But times have changed.

In the hearing today, Mnuchin was accused of everything from tax evasion to unfairly kicking an 80-year old woman out of her house in Florida.  Sounds like a really bad guy.

Though it appears that he had IRS compliant offshore accounts (not tax evasion, but tax compliant). And his company had purchased defaulted mortgages, claimed the collateral (the house) and sold the collateral for a profit.

So, just as you and me may take a tax deduction for our children, and just as an individual may sell his/her house for a profit, perhaps Mnuchin made rational financial decisions and followed the laws that were created by Congress.

So if we can’t blame Mnuchin and Goldman Sachs for nearly blowing up the global economy, who can we blame.

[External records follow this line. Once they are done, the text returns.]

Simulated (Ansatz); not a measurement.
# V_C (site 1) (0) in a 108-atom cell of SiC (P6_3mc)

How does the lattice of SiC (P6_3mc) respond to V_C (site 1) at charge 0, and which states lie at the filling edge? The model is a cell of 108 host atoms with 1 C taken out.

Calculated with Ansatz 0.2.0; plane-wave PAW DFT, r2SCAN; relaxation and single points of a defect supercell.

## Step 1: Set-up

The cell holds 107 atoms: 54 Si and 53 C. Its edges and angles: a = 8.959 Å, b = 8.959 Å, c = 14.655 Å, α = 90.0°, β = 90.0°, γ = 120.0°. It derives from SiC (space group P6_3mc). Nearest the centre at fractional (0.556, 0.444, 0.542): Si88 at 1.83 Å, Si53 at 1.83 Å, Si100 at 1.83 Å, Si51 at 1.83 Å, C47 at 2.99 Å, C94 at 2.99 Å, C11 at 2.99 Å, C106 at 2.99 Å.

With all of the complexities of the housing bubble and the subsequent global financial crisis, it can seem like a web of deceit.  But it all boils down to one simple actor.  It wasn’t Wall Street.  It wasn’t hedge funds.  It wasn’t mortgage brokers.  These entities were operating, in large part, from the natural force of economics: incentives.

It wasn’t even the government’s initiative to promote home ownership that led to the proliferation of mortgages being given to those that couldn’t afford them.

So who was the culprit?

It was the ratings agencies.

Housing prices were driven sky high by the availability of mortgages. Mortgages were made easily available because the demand to invest in mortgages, to fund those mortgages, was sky high.

But what drove that demand to such high levels?

When the mortgages were combined together in a package (securitized as a mix of good mortgages, and a lot of bad/higher yielding mortgages), they were bought, hand over fist, by the massive multi-trillion dollar pension industry, banks and insurance companies.  Yes, the guys that are managing your pension funds, deposit accounts and insurance policies were gobbling up these mortgage securities as fast as they could, but ONLY because the ratings agencies were stamping them all with a top AAA rating.  Who would encourage such a thing?  Congress.  In 1984 they passed a law making it okay for banks, pension funds and insurance companies to buy/treat high rated secondary mortgages like they would U.S. Treasuries.

So as investment managers, in the business of building the best performing risk-adjusted portfolio possible, and in direct competition with their peers, they couldn’t afford NOT to buy these securities.  They came with the safest ratings, and with juicy returns. If you don’t buy these, you’re fired.

To put it all very simply, if these securities were not AAA rated, the pension funds would not have touched them (certainly not to the extent).

With that, if the there’s no appetite to fund the mortgages, the ultra-easy lending practices never happen, and housing prices never skyrocket on unwarranted and unsustainable demand. The housing bubble doesn’t build, doesn’t bust, and the financial crisis doesn’t happen.

That begs the question: Why did the ratings agencies give a top rating to a security that should have received a lower rating, if not much lower?

First, it’s important to understand that the ratings agencies get paid on the products they rate BY the institutions that create them.  That’s right. That’s their revenue model.  And only a group of these agencies are endorsed by the government, so that, in many cases, regulatory compliance on a financial product requires a rating from one of these endorsed agencies.

So as I watched the grilling session of Mnuchin today by Congress, these are the things that crossed my mind.